‘I thought I could wait for a better new launch condo’: How one buyer’s fear ended up costing him 8k

‘I thought I could wait for a better new launch condo’: How one buyer’s fear ended up costing him $358k

LifestyleSingapore

It’s easy to blame bad luck when you miss a property deal, but sometimes the problem isn’t timing — it’s indecision. One realtor we spoke to, S, shared the story of a client who managed to stall himself out of the market entirely. Over four years and nine different ballot opportunities, he never actually bought anything — and it all boiled down to a classic case of analysis paralysis.

Too many projects, and too much to take into account

“I think he was consistent,” S says, half-laughing. “Consistently overthinking. He’d think too much and just didn’t dare to commit when the time came.” At first, S thought nothing of it. People do back out even after getting a queue ballot sometimes; it’s uncommon but not unheard of. But after the fourth or fifth time, it became clear that this client wasn’t going anywhere.
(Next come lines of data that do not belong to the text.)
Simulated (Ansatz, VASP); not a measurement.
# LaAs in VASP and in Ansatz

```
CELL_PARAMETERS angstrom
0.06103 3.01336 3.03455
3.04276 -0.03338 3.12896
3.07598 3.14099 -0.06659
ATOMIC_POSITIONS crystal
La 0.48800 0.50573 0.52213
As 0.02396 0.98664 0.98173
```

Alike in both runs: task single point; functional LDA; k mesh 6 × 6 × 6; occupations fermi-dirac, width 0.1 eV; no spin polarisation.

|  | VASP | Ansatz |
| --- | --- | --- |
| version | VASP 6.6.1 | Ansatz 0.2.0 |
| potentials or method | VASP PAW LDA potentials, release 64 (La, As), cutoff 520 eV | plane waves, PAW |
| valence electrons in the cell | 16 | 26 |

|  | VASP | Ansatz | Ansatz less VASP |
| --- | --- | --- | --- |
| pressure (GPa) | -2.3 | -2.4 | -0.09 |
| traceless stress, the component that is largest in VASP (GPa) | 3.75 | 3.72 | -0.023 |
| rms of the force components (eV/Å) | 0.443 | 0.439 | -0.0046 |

The most painful part is that it wasn’t as if he didn’t have chances. “He had a damn good queue number for AMO and Lentor Mansion, but he’d find some last-minute reason not to go through with it. Sometimes it was an excuse, sometimes just freezing up. But the end result was always the same — no deal.” In total, S estimates the client rejected nine different opportunities, including projects like Clavon, Penrose, and AMO.

All the while, prices kept climbing

Back then, Clavon and Penrose were launching at around $1,500 to $1,600 psf, and AMO was about $1,800 psf. In comparison, resale options like a three-bedroom at Thomson 800 were going for around $2.3 million. To put it in perspective, if he had bought the AMO unit he was once offered, the profit could have been around $358,000 on just a 579-day holding period. Today, the same stack has already climbed from $1,890 psf at launch to about $2,359 psf.

And this isn’t just about one project. If he were to buy today, most new launches — even in non-central regions — are already above $2,100 psf. Every cycle of hesitation closed more doors, and every year that passed raised the bar for entry higher. Asked whether the client was unlucky or just indecisive, S shrugs:

“Probably a mix of both. But after nine launches across four years, it was clear he had stalled himself out of the market.”

The worst part? The client never even bought anything in the end. “I lost contact with him, so I don’t know if he ever did. But this happens very often; people don’t recognise a good deal until they’ve already missed it.”

S’s advice for anyone still stuck in “wait and see” mode is blunt but to the point: “Time is the only commodity you can’t buy back. Maybe you’ll find a better deal in the future, but it’ll always come at the expense of ‘I should have.'”

A lot of this boils down to the myth of the “perfect property”

While S’s client was an extreme example, other realtors have said this isn’t unusual. There is a subset of homebuyers who are perfectionists: they believe they shouldn’t act until they find a property that ticks every box: close to work, close to school, close to an MRT station, cheaper than surrounding projects, future upgrades in the neighbourhood, and on and on.

But the reality is, some degree of compromise is better than nothing. It’s almost impossible to find the “perfect” property purchase that meets every requirement, and while you spend too long trying to find this proverbial unicorn, the real market could be zooming past your comfortable price point.